Apple’s upcoming iPhone 13 release looks set to bring some form of satellite communications component for the first time, but a new report suggests that it might not be what it first seemed.
According to Mark Gurman’s latest Power On newsletter, the iPhone 13 won’t necessarily have satellite connectivity everywhere and is instead designed to be used in emergencies.
Gurman says that the new connection method is designed for disasters where normal cellular connectivity won’t be available. In fact, anywhere where cellular connectivity is functional, Gurman says the satellite component won’t.
After nearly five years exploring how it could work with satellites, Apple is gearing up for its first related launch: emergency features for the iPhone. Apple is working on at least two approaches: transmitting short emergency texts and sending SOS distress signals for crises, like plane crashes or sinking ships, in remote areas.
Gurman also drove home the point that this isn’t traditional satellite communications and that people won’t be able to make calls like they would on a satellite phone. What’s more, Gurman says that is unlikely to happen at all — most certainly not in the near future, likely due to the furor it would cause with Apple’s carrier partners.

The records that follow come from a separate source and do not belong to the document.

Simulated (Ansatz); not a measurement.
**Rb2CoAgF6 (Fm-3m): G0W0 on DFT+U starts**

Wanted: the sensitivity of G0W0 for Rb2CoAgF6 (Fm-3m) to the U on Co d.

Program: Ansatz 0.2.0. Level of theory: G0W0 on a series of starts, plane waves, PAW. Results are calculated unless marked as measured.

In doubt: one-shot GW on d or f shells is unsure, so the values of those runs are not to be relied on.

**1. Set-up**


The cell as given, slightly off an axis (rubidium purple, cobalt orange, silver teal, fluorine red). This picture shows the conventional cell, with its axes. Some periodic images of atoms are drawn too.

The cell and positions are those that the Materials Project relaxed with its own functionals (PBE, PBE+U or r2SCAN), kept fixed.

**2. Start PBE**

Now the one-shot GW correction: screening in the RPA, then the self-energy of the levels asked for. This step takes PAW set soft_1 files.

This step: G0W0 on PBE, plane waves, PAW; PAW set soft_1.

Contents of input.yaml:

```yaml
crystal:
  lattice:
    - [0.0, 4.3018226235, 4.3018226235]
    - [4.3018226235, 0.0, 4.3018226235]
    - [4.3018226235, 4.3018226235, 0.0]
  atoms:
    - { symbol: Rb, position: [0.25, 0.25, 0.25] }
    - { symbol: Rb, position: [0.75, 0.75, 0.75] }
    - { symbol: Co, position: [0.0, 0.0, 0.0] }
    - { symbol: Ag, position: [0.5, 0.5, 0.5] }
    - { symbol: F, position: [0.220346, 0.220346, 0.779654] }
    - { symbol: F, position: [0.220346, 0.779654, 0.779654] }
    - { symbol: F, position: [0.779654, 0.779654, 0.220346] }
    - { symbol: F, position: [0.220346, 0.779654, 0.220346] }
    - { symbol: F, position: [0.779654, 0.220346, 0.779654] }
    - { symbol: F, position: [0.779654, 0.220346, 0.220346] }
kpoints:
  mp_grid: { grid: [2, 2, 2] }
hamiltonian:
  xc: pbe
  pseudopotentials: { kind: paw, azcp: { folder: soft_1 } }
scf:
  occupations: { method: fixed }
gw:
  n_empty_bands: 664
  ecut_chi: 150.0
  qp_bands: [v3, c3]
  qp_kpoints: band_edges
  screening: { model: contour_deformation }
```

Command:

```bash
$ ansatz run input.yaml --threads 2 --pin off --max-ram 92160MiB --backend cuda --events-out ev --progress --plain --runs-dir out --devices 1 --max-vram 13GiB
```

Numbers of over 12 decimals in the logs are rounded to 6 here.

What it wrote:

Some have asked me if these new features mean that the iPhone can be used as a satellite phone and have the ability to make calls anywhere in the world without cellular coverage. The answer is a big no. That’s not happening now, next year, or anytime in the near future.
All being well it’s expected that Apple will announce the iPhone 13 at an event that will likely take place within the next couple of weeks. A smaller notch, new camera systems, and 120Hz display are the main reasons to get excited about this new update if the rumors are to be believed.